Salvadoran voters defied gunfire, bombs, and burning buses to turn out in huge numbers in a telling repudiation of leftist guerrilla threats who had warned voters to stay away from the polls.
At this writing it remained to be seen whether the massive voter turnout in El Salvador's March 28 election would benefit President Jose Napoleon Duarte and his moderate Christian Democrats or former Army major Roberto d'Aubuisson and his right-wing party.
What is not in doubt is that the guerrilla strategy to first prevent and then disrupt the election failed as voters thronged the polling places, despite reports that at least 16 people had been killed in street fighting.

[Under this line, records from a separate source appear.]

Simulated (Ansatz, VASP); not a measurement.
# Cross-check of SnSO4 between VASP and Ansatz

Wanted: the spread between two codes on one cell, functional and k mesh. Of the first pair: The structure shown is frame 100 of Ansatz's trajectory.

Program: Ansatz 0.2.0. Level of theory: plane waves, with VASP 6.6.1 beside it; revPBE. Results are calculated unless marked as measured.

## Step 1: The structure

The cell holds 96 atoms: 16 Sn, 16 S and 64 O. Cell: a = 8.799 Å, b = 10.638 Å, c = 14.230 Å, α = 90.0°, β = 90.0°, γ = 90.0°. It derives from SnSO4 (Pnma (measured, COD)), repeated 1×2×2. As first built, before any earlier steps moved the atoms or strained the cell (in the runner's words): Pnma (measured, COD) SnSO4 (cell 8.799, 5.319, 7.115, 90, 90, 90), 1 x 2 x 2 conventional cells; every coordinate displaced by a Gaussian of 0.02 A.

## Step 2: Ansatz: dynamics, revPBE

The turnout, far beyond all expectations, was so large as the polls opened under a warm tropical sun that waits of three to four hours before voting were common. A scarcity of ballots developed in a number of polling places.
It was obvious that terrorist threats from the guerrillas had not intimidated voters here. Nor does it appear from preliminary reports that voters had been forced by the far right into voting. Sen. Nancy Landon Kassebaum (R) of Kansas, leader of the official US delegation to monitor the election, said that random conversations at the polls indicated to her that there had not been intimidation.
The poll also seemed to confirm President Duarte's dogged determination to hold the elections in the midst of the civil war with the guerrillas.
Although the guerrillas had been encouraged to participate in the elections, they refused such entreaties - calling the vote, which is designed to elect a constituent assembly, a ''farce'' and a ''sham.'' Thus El Salvador's left is not represented in the voting, but a wide spectrum from the far right to the moderate left is included.
As the voting proceeded Sunday, skirmishes between the guerrillas and the Army took place in San Salvador suburbs and the main east-west Pan American highway was cut in two places by the guerrillas.